Tuesday, 21 August 2007
Concrete Poetry
As illustrated in one of my previous blogs about Thomas Allen's 'Pulp Fiction', books can take on many shapes and forms, both 2D and 3D. Here again is another interesting and inventive example of how works of poetry, can become interactive and take on a different form.
The Artist Book "Concrete Poetry" was designed & printed in the Edition + Artist Book Studio in 1996. This book has a sculptural figure that resembles a book, which has a surreal feel about it but still opens and shuts like an everyday book. Its triangular shape can still open out like a normal book, but can also change its structure to resemble shapes. The artist book is not meant to be handled as a normal reading book, but instead with white cotton gloves in the presence of others, i think you can see why.
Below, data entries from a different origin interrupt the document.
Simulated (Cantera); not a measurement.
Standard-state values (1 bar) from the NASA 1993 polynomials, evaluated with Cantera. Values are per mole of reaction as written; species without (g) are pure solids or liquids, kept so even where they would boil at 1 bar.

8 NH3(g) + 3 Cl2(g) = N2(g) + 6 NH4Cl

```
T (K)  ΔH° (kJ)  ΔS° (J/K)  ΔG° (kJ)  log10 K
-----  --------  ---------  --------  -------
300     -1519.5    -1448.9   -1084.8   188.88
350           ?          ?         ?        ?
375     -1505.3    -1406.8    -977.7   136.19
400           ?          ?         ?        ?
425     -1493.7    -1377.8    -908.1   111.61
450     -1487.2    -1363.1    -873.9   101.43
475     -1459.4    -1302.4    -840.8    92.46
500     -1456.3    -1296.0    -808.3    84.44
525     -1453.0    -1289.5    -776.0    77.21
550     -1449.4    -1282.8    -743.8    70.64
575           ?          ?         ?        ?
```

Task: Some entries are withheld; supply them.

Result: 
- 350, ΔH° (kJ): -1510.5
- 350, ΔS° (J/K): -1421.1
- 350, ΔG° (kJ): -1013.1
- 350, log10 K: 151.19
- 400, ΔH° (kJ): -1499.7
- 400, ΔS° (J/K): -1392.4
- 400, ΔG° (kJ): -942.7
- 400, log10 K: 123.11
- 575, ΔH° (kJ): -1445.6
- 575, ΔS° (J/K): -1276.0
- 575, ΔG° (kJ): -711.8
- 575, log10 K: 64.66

Play, interaction and movement often disrupts our common experience of reading, as does non-linear text. Bernadette Crockford’s Concrete poetry 1996, with its origami-like folds, opens like a flower to reveal text that follows the paper creases. The reader must turn the book to read, playing with different combinations of sentences along different folds, and making up a different poem each time the book is read.
To come to some sort of conclusion, i think that the subject matter of books ought to determine the design of the book they are inscribed in. In this case, poems are emotive, generate feeling and reaction, so by designing a book where the shape generates a similar response seems to work well with its content.